YUCCA MOUNTAIN: Project's deadline falls back

Repository's opening to slip at least two years, official says

By STEVE TETREAULT
STEPHENS WASHINGTON BUREAU

WASHINGTON -- The Energy Department's top manager for nuclear waste disposal said Monday the Yucca Mountain repository will slip at least two years beyond its planned 2010 opening, while another DOE official said the delay could be even longer.

The comments marked the first time that DOE officials have said publicly that mounting technical, legal and budget problems will delay the government's goal to start accepting highly radioactive spent fuel for burial in Nevada at the turn of the decade.

"I believe it is a little bit more than a year-to-year slip, to be honest with you," Margaret Chu, director of the Office of Radioactive Waste Management, said. "Because we have budget uncertainty, we're hoping 2012."

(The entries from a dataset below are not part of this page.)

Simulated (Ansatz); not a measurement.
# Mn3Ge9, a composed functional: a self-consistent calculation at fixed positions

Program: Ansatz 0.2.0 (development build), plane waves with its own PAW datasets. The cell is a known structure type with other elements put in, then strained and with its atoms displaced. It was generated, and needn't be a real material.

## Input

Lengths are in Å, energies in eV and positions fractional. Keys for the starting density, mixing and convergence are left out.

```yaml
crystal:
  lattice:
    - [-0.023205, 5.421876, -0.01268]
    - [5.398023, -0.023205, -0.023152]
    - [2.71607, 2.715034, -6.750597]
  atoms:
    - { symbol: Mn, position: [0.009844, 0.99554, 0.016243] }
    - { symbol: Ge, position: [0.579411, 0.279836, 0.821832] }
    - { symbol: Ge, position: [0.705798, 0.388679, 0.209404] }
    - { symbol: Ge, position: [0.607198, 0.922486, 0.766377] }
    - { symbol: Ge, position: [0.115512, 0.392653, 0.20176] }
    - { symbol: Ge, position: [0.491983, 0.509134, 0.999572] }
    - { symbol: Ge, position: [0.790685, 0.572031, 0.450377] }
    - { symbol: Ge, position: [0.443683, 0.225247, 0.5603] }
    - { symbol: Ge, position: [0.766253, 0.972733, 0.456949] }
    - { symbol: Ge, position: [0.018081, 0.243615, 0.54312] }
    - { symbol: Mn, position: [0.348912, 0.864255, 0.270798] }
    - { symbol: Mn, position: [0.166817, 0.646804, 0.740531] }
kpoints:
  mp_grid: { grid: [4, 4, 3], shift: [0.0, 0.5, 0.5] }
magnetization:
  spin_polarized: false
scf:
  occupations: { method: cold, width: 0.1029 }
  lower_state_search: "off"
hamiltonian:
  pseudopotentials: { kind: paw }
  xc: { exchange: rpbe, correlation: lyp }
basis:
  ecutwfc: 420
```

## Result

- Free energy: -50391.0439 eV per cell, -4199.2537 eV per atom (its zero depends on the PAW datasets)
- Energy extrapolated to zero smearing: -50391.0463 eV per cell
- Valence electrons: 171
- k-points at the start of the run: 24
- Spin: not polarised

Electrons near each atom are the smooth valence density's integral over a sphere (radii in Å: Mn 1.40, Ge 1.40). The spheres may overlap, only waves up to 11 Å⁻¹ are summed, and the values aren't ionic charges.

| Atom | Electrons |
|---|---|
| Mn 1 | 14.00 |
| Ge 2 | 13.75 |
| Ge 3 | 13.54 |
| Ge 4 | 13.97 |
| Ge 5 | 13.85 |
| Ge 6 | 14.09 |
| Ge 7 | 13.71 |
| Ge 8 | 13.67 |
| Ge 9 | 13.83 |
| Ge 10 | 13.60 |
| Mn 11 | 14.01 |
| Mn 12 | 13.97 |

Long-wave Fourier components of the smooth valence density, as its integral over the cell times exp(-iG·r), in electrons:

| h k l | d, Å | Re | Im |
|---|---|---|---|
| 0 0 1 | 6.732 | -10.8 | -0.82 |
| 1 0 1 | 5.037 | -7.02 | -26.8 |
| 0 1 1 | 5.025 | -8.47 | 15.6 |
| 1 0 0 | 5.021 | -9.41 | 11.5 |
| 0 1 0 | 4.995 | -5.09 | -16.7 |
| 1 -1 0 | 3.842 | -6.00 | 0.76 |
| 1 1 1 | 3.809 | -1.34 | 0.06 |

Chu commented after the Energy Department's announcement of its proposed 2006 spending plan for Yucca Mountain. The department is asking Congress to allocate $651 million, which is about half what it projected last year would be needed if the program were on track.

Energy Secretary Samuel Bodman said the new request "is money we think we can spend responsibly on Yucca Mountain based on the current situation we are dealing with."

DOE officials have said the Yucca project was thrown off kilter by a federal court ruling last summer against the repository's radiation protection standards and by a Nuclear Regulatory Commission order to rebuild a 4-million document electronic database.

DOE in November abandoned a plan to file a 45-volume repository license application to the Nuclear Regulatory Commission by the end of 2004. A department official said Monday that because of legal uncertainties, an application might not be handed to the NRC this year even if DOE finishes it.

Chu said the Environmental Protection Agency expects to rewrite a radiation standard by the end of this year. But EPA and DOE officials retracted the statement later, with an EPA official saying a draft standard might be issued by this summer. The official said he could not say when it would be finalized.

Nevada officials who have worked to derail Yucca Mountain on safety grounds said they were cheered by the latest slippage. "Delay is our friend, and time is our ally," said Richard Bryan, a former governor and U.S. senator.

Rep. Shelley Berkley, D-Nev., said DOE credibility is shattered by the shifting timelines. "Adding two years to the schedule does not change anything," Berkley said. "They cannot make a safe repository."

Sen. Harry Reid, D-Nev., said "all the time in the world will not be enough for DOE to open Yucca Mountain," and Sen. John Ensign, R-Nev., said any delay "brings it one step closer to final defeat."

Nuclear utilities and officials from states that want to get rid of their radioactive waste are frustrated, said Martez Norris, administrator of the Nuclear Waste Strategy Coalition.

"We've been very, very concerned about how this program is falling behind," said Norris, who said coalition members will meet shortly to discuss the matter.

Among items that might be brought up, Norris said, is whether to call for the Yucca Mountain Project to be removed from the Energy Department and given to a "quasi-government operation" to manage.

The Nuclear Energy Institute, an industry lobby group, is less concerned, spokesman Mitch Singer said. He said nuclear power companies are satisfied DOE is showing slow progress.

"What they are telling us is as long as they are perceiving progress toward Yucca Mountain, and they are perceiving progress, they are not concerned and that is not an impediment to building new nuclear plants," Singer said.

No official announcement has been made, but the Energy Department began shifting the Yucca Mountain Project from the 2010 goal after Congress declined to fund the repository fully last year, said Ted Garrish, the project's deputy director.

"When we did the budget last year, we made it clear if we didn't get $880 million, there was no way that 2010 is going to work," Garrish said. At the end of a long fight, lawmakers approved $577 million.

Garrish said a Yucca Mountain opening could stretch longer than 2012 depending on obstacles ahead. DOE expects more legal challenges from Nevada and from environmental groups and more fights in Congress over spending for the $58 billion project.

"I don't think we have a position" on a new target date, Garrish said. "There are so many things."

The Energy Department budget proposes to grant $3.5 million to Nevada for Yucca Mountain oversight and $7 million to be divided among counties.